London CNN  — 

Facebook acknowledges its systems failed to catch the livestream video of the New Zealand mosque attack, shedding new light on how the company became aware of the video.

In a blog post late Wednesday evening the social media company’s vice president of integrity, Guy Rosen, wrote that the shooter’s video did not trigger Facebook’s automatic detection systems because its artificial intelligence did not have enough training to recognize that type of video.

The shooter livestreamed 17 minutes of the horrific attack – which left 50 people dead – on Facebook.

Facebook said when the video was live, fewer than 200 people watched it. The video was later viewed 4,000 times before Facebook took it down. The company hasn’t said exactly when it removed the shooter’s video.

Since the attack, the video has been downloaded and re-uploaded millions of times to various platforms.

New Zealand leaders have criticized Facebook for not taking enough action to remove all versions of the video.

Artificial Intelligence systems rely on “training data,” in which Facebook and other companies feed their software examples of content to take down. Facebook uses such systems to help catch and take down content like nudity and terrorism.

“We’ve been asked why our image and video matching technology, which has been so effective at preventing the spread of propaganda from terrorist organizations, did not catch those additional copies,” Rosen wrote. “What challenged our approach was the proliferation of many different variants of the video, driven by the broad and diverse ways in which people shared it.”

Rosen also revealed that the way users flagged the video led to a delay in Facebook’s reaction. The social network has in the past focused on reacting immediately to videos that show suicide.

The first user reports of New Zealand attack video, which came after the livestream ended, labeled it as something “other than suicide” and as such “it was handled according to different procedures.” Rosen said Facebook is addressing that logic to escalate other types of content more quickly.

Facebook users can flag as in appropriate content that includes nudity, violence, harassment, false news, spam, terrorism, hate speech, gross content and suicide or self-injury.

Further complicating the problem for Facebook, a core community of “bad actors” worked together to continually upload edited versions of the video. The iterations – which included videos filmed off of television and computer monitors – worked to deceive the AI system and allowed those copies to spread, Rosen wrote.

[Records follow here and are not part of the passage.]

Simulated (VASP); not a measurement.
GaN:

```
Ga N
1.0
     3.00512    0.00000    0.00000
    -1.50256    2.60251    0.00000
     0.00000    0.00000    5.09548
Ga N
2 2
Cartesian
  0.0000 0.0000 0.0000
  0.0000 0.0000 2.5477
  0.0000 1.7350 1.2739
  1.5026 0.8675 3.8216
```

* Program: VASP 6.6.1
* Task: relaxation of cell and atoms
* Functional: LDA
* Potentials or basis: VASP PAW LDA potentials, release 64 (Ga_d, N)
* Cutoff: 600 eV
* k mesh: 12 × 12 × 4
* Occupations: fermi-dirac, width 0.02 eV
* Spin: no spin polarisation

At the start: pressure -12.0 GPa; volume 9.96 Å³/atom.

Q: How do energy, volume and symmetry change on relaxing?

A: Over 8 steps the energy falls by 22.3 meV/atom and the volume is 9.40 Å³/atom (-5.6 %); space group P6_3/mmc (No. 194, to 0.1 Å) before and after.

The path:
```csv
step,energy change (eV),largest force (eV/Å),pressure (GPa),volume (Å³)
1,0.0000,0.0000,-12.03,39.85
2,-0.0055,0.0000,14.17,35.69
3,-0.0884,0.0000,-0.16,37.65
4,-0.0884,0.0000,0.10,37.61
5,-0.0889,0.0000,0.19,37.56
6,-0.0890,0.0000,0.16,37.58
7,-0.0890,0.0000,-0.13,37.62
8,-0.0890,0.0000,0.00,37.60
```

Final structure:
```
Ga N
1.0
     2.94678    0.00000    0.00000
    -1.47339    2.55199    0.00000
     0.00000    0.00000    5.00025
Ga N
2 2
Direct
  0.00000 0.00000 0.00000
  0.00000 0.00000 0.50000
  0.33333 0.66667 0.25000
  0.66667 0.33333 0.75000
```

Facebook will now start using an audio-based technology to detect videos that might have been edited to trick the visual AI system, Rosen wrote.

Some critics have called on Facebook to place a time delay on Facebook live streams. but Rosen argued that such a delay would not address the problems they faced with the New Zealand video, and a delay “would only further slow down videos getting reported, reviewed and first responders being alerted to provide help on the ground.”